Rat Patrol UK

Rats are as comfortable in the water as on land. They can tread water for days and swim long distances underwater. In Chicago, the waves of Lake Michigan may be daunting but the sluggish Chicago River is ideal for low-tech rat boats made from recycled materials of all kinds.

It doesn't matter what your boat is made from, just don't fall in! You don't want to know whats in that murky grey water.

The ideal rat boat would be an amphibious bicycle that could ride to the river, dive right in, return to land elsewhere and continue on its way. For now, we have only built trailer-carried boats that must return to their launch points.

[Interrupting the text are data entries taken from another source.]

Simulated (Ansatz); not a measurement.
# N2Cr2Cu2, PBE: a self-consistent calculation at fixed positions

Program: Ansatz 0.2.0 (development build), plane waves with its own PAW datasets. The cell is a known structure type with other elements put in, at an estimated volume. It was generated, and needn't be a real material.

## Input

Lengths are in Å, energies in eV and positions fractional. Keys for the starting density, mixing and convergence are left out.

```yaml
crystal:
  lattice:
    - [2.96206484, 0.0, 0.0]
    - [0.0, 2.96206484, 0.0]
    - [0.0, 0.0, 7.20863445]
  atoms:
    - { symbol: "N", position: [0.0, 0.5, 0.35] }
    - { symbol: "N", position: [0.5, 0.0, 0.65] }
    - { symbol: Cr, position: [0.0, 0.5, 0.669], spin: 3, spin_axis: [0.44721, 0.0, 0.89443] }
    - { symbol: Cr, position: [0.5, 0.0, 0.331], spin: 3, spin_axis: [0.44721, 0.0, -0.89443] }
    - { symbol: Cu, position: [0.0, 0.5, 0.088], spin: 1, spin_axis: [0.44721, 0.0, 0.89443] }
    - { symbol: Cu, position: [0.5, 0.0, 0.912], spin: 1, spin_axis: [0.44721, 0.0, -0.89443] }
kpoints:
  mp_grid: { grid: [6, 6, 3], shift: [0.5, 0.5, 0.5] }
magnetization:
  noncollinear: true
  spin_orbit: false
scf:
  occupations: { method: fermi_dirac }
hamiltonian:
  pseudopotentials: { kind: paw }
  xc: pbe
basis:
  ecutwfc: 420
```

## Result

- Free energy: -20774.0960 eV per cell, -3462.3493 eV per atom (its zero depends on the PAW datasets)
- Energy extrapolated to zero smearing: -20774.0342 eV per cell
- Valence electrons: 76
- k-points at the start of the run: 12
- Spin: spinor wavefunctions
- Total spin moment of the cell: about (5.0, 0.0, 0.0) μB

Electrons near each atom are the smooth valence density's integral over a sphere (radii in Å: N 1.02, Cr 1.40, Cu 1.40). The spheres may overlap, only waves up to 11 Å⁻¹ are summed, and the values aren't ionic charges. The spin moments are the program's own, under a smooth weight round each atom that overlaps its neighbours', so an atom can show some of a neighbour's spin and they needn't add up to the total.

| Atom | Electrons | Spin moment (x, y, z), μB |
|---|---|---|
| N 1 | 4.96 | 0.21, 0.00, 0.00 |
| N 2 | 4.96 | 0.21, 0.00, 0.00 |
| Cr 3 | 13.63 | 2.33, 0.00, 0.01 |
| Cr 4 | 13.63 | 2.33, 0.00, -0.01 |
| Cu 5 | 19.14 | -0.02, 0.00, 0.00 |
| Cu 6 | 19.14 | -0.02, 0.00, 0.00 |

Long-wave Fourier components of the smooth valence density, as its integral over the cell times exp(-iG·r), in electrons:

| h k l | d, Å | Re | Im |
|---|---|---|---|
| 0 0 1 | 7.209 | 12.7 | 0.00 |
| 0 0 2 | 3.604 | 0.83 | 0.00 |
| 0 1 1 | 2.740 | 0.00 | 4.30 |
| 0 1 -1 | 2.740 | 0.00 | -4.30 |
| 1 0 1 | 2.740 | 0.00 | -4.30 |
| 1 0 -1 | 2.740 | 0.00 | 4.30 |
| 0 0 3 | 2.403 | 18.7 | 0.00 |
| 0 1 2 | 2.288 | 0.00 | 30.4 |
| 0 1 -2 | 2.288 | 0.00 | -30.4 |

Around the world, many people have experimented with home-made watercraft. From the sleekly engineered racers of human-powered boat clubs to the salvage vernacular of hippie houseboats in Sausalito, its not difficult to build your own home-built boat from common materials.

Matt the Rat and Plumber Mike ventured down the Chicago River on the trashboat Water Bug in 2007
The Miss Rockaway Armada floated down the Mississippi in the summers of '06 & '07
A Puerto Rican kayak made from 2-liter bottles.
Row boat in India made from 235 soda bottles, vines and PVC pipe.
Marcus Eriksen rowed and pedaled this bottle catamaran made of recycled materials all the way down the Mississippi in 2003.
Richie Sowa built an entire floating island in a lagoon in the Yucatan. 250,000 plastic bottles and a bamboo framework provide the flotation for a 2-story house and several mini beaches shaded by mangroves. Sadly the island was destroyed by hurricane in 2005.

But the most spectacular trash boat of all has to be the Son of Town Hall, built by the Flying Neutrinos as a floating raft home, made of salvaged lumber and kept afloat on chunks of styrofoam. After several years in various harbors of the northeast in the early 1990s, the Neutrinos set off across the Atlantic using the only the wind and current to push their boat all the way to the coast of Ireland and then on to France.


Bouyancy, of course, is the key to floating a boat. You can assemble your recycled materials into a sealed hull like a conventional boat. Or you can collect bouyant objects to build a raft. Styrofoam can sometimes be scavenged, but discarded bottles, buckets and jugs are far more common. You will need to collect a lot of them.

A liter of water weighs one kilogram. So your raft will need to displace more liters of river water than your weight (and the boat's) in order to achieve positive buoyancy:

Example
150 lb you + 15 lb boat
= 75 kg
neutral buoyancy
= 75 liters
= 38 two-liter soda bottles
= 20 one-gallon jugs

If you have negative buoyancy in the equation (not enough flotation) your boat will sink, but at neutral bouyancy you will just be sitting in the water, between sinking and floating. If you want to stay dry you will need positive bouyancy, so collect more bottles, at least l50% more than the neutral buoyancy equation above requires. The more bouyancy the better, you never know what you extras you might want to take along. Making a stable raft that won't flip over is another matter!